Shoot first, ask questions later
Trust an incident involving shopping, luxury fashion and taking pictures to spark an impromptu political protest in Hong Kong. What has turned into the political storm of the week - specifically for Italian fashion label Dolce & Gabbana, the target of this protest - was instigated by a guard at the store telling off a local photographer.
According to Apple Daily, security staff at the Harbour City shop tried to stop its photographers taking shots there, and told them mainland tourists were allowed to take photos but locals could not. Spurred on by news reports and social media, more than 1,000 people gathered outside the store on Sunday, demanding an apology.
The incident has now been reported internationally, creating unwanted attention for the label, which was not long ago embroiled in a tax controversy in Italy.
Some say the incident and its aftermath has revealed a double standard by Dolce & Gabbana towards the haves and have-nots of society and taps into a deep insecurity among Hongkongers about the social inequality that exists here. We are a society obsessed with high luxury and fashion but where only about 20 per cent of the population earns enough to pay tax.
Professor Chung Kim-wah, director of Polytechnic University's Centre for Social Policies Studies, has reportedly linked this to Hong Kong people's feelings of insecurity about being 'taken over by mainlanders' since they are the 'backbone of our economy'. These are pressing issues, but the facts of what was said remain fuzzy, and one can't help feel that we're making a mountain out of a molehill.
Some reports have evoked the basic freedoms and rights of the Hong Kong public, given that the photographers were not actually in the store but on the street. But there have been more sinister suggestions of racism. Apple Daily, the Chinese-language newspaper that broke the story, alleged the store and the mall had a racist attitude, and suggested there was a rising anti-mainland sentiment amongst locals surrounding the matter.

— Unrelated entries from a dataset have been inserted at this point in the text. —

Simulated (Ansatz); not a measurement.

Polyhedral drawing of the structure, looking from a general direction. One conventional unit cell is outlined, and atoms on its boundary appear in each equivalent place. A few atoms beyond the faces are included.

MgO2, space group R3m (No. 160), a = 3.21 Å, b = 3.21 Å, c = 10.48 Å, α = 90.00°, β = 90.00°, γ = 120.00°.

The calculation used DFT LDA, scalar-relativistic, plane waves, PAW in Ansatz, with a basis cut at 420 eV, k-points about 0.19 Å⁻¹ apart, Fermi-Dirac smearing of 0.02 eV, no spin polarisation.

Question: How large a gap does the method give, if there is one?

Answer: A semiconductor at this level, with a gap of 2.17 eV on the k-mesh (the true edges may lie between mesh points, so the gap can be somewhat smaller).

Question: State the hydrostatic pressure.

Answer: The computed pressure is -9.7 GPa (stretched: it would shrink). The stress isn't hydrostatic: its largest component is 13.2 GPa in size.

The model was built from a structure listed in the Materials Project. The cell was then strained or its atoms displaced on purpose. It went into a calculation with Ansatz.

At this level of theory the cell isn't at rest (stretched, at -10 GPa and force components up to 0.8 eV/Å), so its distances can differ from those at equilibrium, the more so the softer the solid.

Dolce & Gabbana's statement, released on Monday, said: 'Controversial statements reported in the Hong Kong press have not been made by Dolce & Gabbana nor its staff, and we strongly reject any racist or derogatory comments. It is regrettable that Dolce & Gabbana has been brought into this matter, but we wish to underline that our company has not taken part in any action aiming at offending the Hong Kong public.'
Falling short of an apology, this has failed to dampen the zeal of some protesters, who have called for another rally outside the store this Sunday. The local blogosphere is awash with comments decrying the brand, with some calling for a boycott or urging it to leave Hong Kong. Others have even vented their own views about 'communist mainlanders' and 'gweilos'.
What is most needed is a sense of perspective. There are plenty more serious social inequalities to deal with ahead of this - a good place to start would be the dire treatment of minorities in the city. It's unlikely the label's Milan head office had anything to do with policies about who may or may not photograph the store. It was most likely a careless, idiotic comment made by one person. We're all watching curiously to see how this plays out.